Op-Eds Opinion

General Education: A Senior’s Prospective

The higher education system in the United States of America is designed for you, yes you, with these words in front of your pupils, to be poor. While you are in school and presumably racking up debt and taking courses that may or may not pertain to whatever it is you’re supposed to feel like you maybe could possibly one day have some slight inkling of desire to do with your life, you are supposed to be poor, because you’re making an investment!

Jake Nelson
Business Manager

 

 

 

jakenelsonThe higher education system in the United States of America is designed for you, yes you, with these words in front of your pupils, to be poor. While you are in school and presumably racking up debt and taking courses that may or may not pertain to whatever it is you’re supposed to feel like you maybe could possibly one day have some slight inkling of desire to do with your life, you are supposed to be poor, because you’re making an investment! 

How do you stay afloat while in college? That’s easy, my friend! Find a source of un-taxable income! What’s that, Mr. Nelson?! You crazy kids, un-taxable income is found by selling what can’t legally be sold! It comes in all shapes, sizes, colors and scents! It’s real easy to do because everyone is bound to want some kind of product you’re selling. Do I have your attention?

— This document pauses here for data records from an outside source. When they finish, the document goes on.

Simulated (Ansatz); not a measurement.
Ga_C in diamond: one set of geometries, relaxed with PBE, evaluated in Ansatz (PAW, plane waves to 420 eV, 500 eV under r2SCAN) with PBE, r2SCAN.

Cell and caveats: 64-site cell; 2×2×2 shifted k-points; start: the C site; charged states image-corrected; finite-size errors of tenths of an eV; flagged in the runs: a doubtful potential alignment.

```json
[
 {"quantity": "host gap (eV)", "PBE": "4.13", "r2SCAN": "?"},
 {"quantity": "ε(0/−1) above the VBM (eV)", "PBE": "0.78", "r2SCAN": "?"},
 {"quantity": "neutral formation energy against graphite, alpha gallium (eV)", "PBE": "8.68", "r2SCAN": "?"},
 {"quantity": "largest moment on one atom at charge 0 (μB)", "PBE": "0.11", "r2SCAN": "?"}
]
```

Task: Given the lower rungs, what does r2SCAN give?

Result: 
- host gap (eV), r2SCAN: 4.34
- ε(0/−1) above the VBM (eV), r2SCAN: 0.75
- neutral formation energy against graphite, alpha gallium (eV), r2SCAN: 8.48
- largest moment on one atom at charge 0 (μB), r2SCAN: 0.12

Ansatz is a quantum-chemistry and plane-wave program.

Do I genuinely believe that the United States of America, with its educational subsidies and misinformed populace, actually wants kids to be drug dealers while in college? No. Although the Gangnam style craze was only two years ago and most girls I know twerk before they read, I promise I’m not a cynic. 

The system that has been created could theoretically support this kind of activity. I wouldn’t know, but I do happen to be a Business major, so it is pretty obvious that un-taxable income is a hell of a lot prettier in the bank account than that which is taxable. 

Let’s not be naïve right now, there are a plethora of other ways to make money while studying in college. One could work with the seasons and shovel driveways; one could find a paid internship or even a work study job. Hell, we all have computers – start a business, create an app! Do you see what I’m trying to say?

If you’re an underclassman who can’t wait for the weather to warm up so you can finally be in awe of tanned girls at the height of sundress season, if you can’t wait for another summer of mowing lawns and Bud Lights by the pool before “accidentally” texting your ex-girlfriend, if you’re even mildly excited for your next year of college, stop reading immediately.

This article is written by a philosophically inclined and musically obsessed 22-year-old who got his first job interview a week ago. It went quite well, thanks for asking, but he feels something funny just below his jugular these days, like he’s missing something he’s yet to have. 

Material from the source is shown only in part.